Southfund argues on appeal that because the City presented no evidence showing specifically the noise levels or overflights at the property in question, it cannot show that the nuisance did not increase during the past four years. Alternatively, Southfund argues the statute of limitation does not accrue until the landowner is denied compensation for the taking and, therefore, the complaint is not barred by the statute of limitation. As to its nuisance claim, Southfund contends this is not time barred because the airport is a continuing nuisance and the statute of limitation begins to run with each fresh occurrence of the injury complained of.
"To prevail at summary judgment under OCGA 9-11-56
, the moving party must demonstrate that there is no genuine issue of material fact and that the undisputed facts, viewed in the light most favorable to the nonmoving party, warrant judgment as a matter of law. . . . A defendant may do this by showing the court that the documents, affidavits, depositions and other evidence in the record reveal that there is no evidence sufficient to create a [genuine] jury issue on at least one essential element of plaintiff's case. . . . A defendant who will not bear the burden of proof at trial need not affirmatively disprove the nonmoving party's case; instead, the burden on the moving party may be discharged by pointing out by reference to the affidavits, depositions and other documents in the record that there is an absence of evidence to support the nonmoving party's case." Lau's Corp. v. Haskins, 261 Ga. 491 (405 SE2d 474) (1991)
1. Southfund's claims are governed by the four-year statute of limitation for trespass or damage to realty under OCGA 9-3-30
. City of Atlanta v. Starke, 192 Ga. App. 267
, 268 (384 SE2d 419
) (1989). Accordingly, as Southfund's complaint was filed on September 28, 1994, its cause of action for inverse condemnation must have accrued after September 28, 1990.
The City submitted evidence showing that the number of flights of the noisier Stage 2 aircraft 2
declined from 1077 flights daily in 1987 to 479 flights in 1991, and then to 369 flights in 1993. Further, although there was a corresponding increase in quieter Stage 3 aircraft, the total number of flights has not increased since September 1990, and flight patterns have not changed since February 1986.
Southfund does not dispute the accuracy of this evidence, but instead contends the City is not entitled to summary judgment because it presented no evidence specific to the noise levels and overflights at Southfund's property We disagree. The City's evidence as to the frequency of flights, flight patterns, and reduction in numbers of flights of Stage 2 aircraft, is sufficient to show there has been no increase in the nuisance over Southfund's property and, if Southfund had a cause of action, it accrued more than four years prior to the date of the filing of their complaint. See Provident Mutual Life Ins. Co. v. City of Atlanta, 864 FSupp. 1274, 1284 (N.D. Ga. 1994). In light of this, Southfund cannot rest on its pleadings, but, in order to create a issue, must point to some specific evidence showing that the Corp., supra at 491. As Southfund has submitted no evidence on this issue, we find the trial court correctly granted summary judgment to the City on the inverse condemnation claim.

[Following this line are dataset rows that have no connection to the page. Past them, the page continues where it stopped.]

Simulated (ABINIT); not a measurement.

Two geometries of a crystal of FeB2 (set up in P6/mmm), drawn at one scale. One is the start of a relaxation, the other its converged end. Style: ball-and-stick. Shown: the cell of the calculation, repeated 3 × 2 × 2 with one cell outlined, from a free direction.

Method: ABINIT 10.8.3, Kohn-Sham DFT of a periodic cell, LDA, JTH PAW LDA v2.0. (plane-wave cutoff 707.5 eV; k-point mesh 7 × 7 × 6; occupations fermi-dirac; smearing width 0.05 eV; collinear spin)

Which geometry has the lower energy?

2. Alternatively, Southfund argues its cause of action did not accrue until it was denied compensation for the taking. But, that is not the law in Georgia. The Georgia Constitution, Art. I, Sec. III, Par. I, provides: "(a) Except as otherwise provided in this Paragraph, private property shall not be taken or damaged for public purposes without just and adequate compensation being first paid." Therefore, as the court points out in Provident Mutual, the denial of just compensation is operative at the moment of the taking. Provident Mutual, supra at 1282. In this instance, we find the moment of taking to be the time when the runways became operational and the injury became immediately apparent. Even if it can be argued that a new taking occurred when the number of flights increased in 1987, 3
this is still outside the four-year statute of limitation.
3. Southfund also argues that its claim of nuisance is not barred by the four-year statute of limitation because the airport is a continuing nuisance and the statute of limitation begins to run with each fresh occurrence of the nuisance.
In City Council of Augusta v. Lombard, 101 Ga. 724 (28 SE 994) (1897), the Georgia Supreme Court discussed the tests for determining whether a nuisance is continuing or permanent as follows: "A nuisance, permanent and continuing in its character, the destruction or damage being at once complete upon the completion of the act by which the nuisance is created, gives but one right of action, which accrues immediately upon the creation of the nuisance and against which the statute of limitations begins, from that time, to run. . . . Where a nuisance is not permanent in its character but is one which can and should be abated by the person erecting or maintaining it, every continuance of the nuisance is a fresh nuisance for which a fresh action will lie." (Citations and punctuation omitted.) Id. at 727. Further, "[w]here one creates a nuisance and permits it to remain, it is treated as a continuing wrong and giving rise, over and over again, to causes of action. But the principle upon which one is charged as a continuing wrong-doer is, that he has a legal right, and is under a legal duty, to terminate the cause of the injury." Id.
Applying these principles to the instant case, we find the airport to be a permanent rather than a continuing nuisance. Once Runway 26R was completed in 1984, its use necessarily constituted an injury to Southfund's property. Further, as previously discussed, the damage to the property was complete and capable of being fully compensated from the first day the runway became operational.
We note the District Court came to the same conclusion in Provident Mutual Life Ins. Co. v. City of Atlanta, No. 1:93-CV-1341-JTC (N.D. Ga. March 28, 1995). 4
In that Case, the court found that the operation of the airport is done for the public's benefit, the noise, vibration, and pollution associated with its operation will not be abated, and this damage was apparent from the initial operation of the runway Accordingly, the court determined that the airport was not a continuing nuisance and the claim was barred by the statute of limitation. Id.
Further, although Southfund alleges the noise injury comes from improper operations and maintenance of the airport and improper operation of the Noise Abatement Program, it points to no evidence of this in the record. Inasmuch as the City has presented evidence of the airport's proper construction, maintenance, noise abatement operations and environmental protection measures, Southfund may not rest on its pleadings but must point to some evidence creating a triable issue. Lau's Corp., supra at 491.
Accordingly, we find the airport is not a continuing nuisance in the instant case. Therefore, since the damage complained of became apparent at the time the runways in question began operating, and since Southfund does not show any increase in the nuisance occurring within the four-year period prior to the bringing of its complaint, the nuisance claim is likewise barred by the applicable four-year statute of limitation. The trial court did not err in granting the City's motion for summary judgment on this claim.
4. In light of our findings that Southfund's claims are barred by the applicable statute of limitation and rejecting its contention that the airport is a continuing nuisance, we need not address Southfund's remaining arguments concerning the constitutionality vel non of OCGA 36-33-5
requiring ante litem notice to municipalities.
Clifford E. Hardwick IV, Charles G. Hicks, for appellee.